The I()dentity strategy

What’s the pattern?

One simple, but convenient, strategy is to use the base I() function to create objects of class AsIs. These are useful for representing values that should remain as is, when the default might be to change them in some way.

What are some examples?

There are two places that you can use I() in base R:

  • When creating a data frame, you can use it to request that data.frame() not transform the column in any way. It’s one way you can create a list-column in base R:

    x <- list(1, 2:3, 4:6)
    
    # By default, if you give a data frame a list it will try to make
    # each element a column:
    data.frame(x = x)
    #> Error in (function (..., row.names = NULL, check.rows = FALSE, check.names = TRUE, : arguments imply differing number of rows: 1, 2, 3
    
    # But if you wrap it in `I()` it will become a list-column
    data.frame(x = I(x))
    #>         x
    #> 1       1
    #> 2    2, 3
    #> 3 4, 5, 6
  • When fitting a linear model, I() allows you to escape the usual Wilkinson-Rogers interpretation of addition and multiplication and instead created a transformed input:

    # fit a model with three terms: x, y, x:y
    lm(z ~ x * y)
    
    # fit a model with one term: x * y
    lm(z ~ I(x * y))

You’ll see I() used in a variety of places in the tidyverse:

  • In readr, you can use I() to indiate that you are supplying a string containing the literal data, rather than a path giving where to find the data:

    readr::read_csv(I("x,y\n1,2"))
    #> # A tibble: 1 × 2
    #>       x     y
    #>   <dbl> <dbl>
    #> 1     1     2
  • In ggplot2, you can use it to indicate that the values don’t need to be transformed; they’re the literal aeshetic values already. For example, compare the following two plots:

    library(ggplot2)
    
    df <- data.frame(x = 1:2, colour = c("red", "green"))
    
    df |> ggplot(aes(x, fill = colour)) + geom_bar()
    df |> ggplot(aes(x, fill = I(colour))) + geom_bar()
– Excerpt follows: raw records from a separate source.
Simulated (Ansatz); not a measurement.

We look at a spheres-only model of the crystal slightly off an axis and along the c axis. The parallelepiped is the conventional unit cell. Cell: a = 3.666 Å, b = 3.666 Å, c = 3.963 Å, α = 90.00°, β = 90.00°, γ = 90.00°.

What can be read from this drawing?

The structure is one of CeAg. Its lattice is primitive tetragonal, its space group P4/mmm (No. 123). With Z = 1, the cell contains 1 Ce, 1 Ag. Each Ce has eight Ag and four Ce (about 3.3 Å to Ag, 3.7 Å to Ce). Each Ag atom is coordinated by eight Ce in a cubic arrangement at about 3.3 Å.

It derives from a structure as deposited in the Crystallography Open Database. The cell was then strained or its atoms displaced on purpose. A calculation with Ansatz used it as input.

    Two bar plots. In the plot the bars are coloured blue-green and a pinkish red, using the default ggplot2 colour scale. In the second plot, the bars are coloured red and bright green, using the literal R "red" and "green" colours. The first plot has a legend; the second does not.

    Two bar plots. In the plot the bars are coloured blue-green and a pinkish red, using the default ggplot2 colour scale. In the second plot, the bars are coloured red and bright green, using the literal R "red" and "green" colours. The first plot has a legend; the second does not.

  • httr2, a tool for generating HTTP requests, will automatically escape special characters when constructing a URL. You can use I() to say that you’ve already escaped the string and it doesn’t need further escaping.

How can I use it?

I() wraps adds the "AsIs" class to the object it wraps, so you can detect if I() has been used by checking for inherits(x, "AsIs").

It’s best used for simple cases where there are two possible interpretations for an argument and one of them has more of a sense for being untransformed or unaltered in some way. For example, you could imagine using it instead of fixed() in stringr if there was only a choice between regular expressions and fixed stringr, but it’s not quite powerful.

If you’re using I() for escaping, it’s good practice to wrap any escaped values in I() to indicate that you’ve escaped them. That ensures that you never accidentally double-escape an input. For example, this is how you might write code like what httr2 uses to escape query parameters.

escape_params <- function(x) {
  if (inherits(x, "AsIs")) {
    x
  } else {
    I(curl::curl_escape(x))
  }
}

x <- escape_params("Good morning")
x
#> [1] "Good%20morning"

Wrapping the output in I() ensures that no matter how many times we call escape_params() the string is only escaped once. This is a particularly useful property as your code starts to get more complicated.

escape_params(x)
#> [1] "Good%20morning"

You can see here one of the downsides of using I(): the printed output of wrapped objects are no different from the objects themselves leaving to potentially confusing behaviour when two seemingly identical inputs yield different outputs.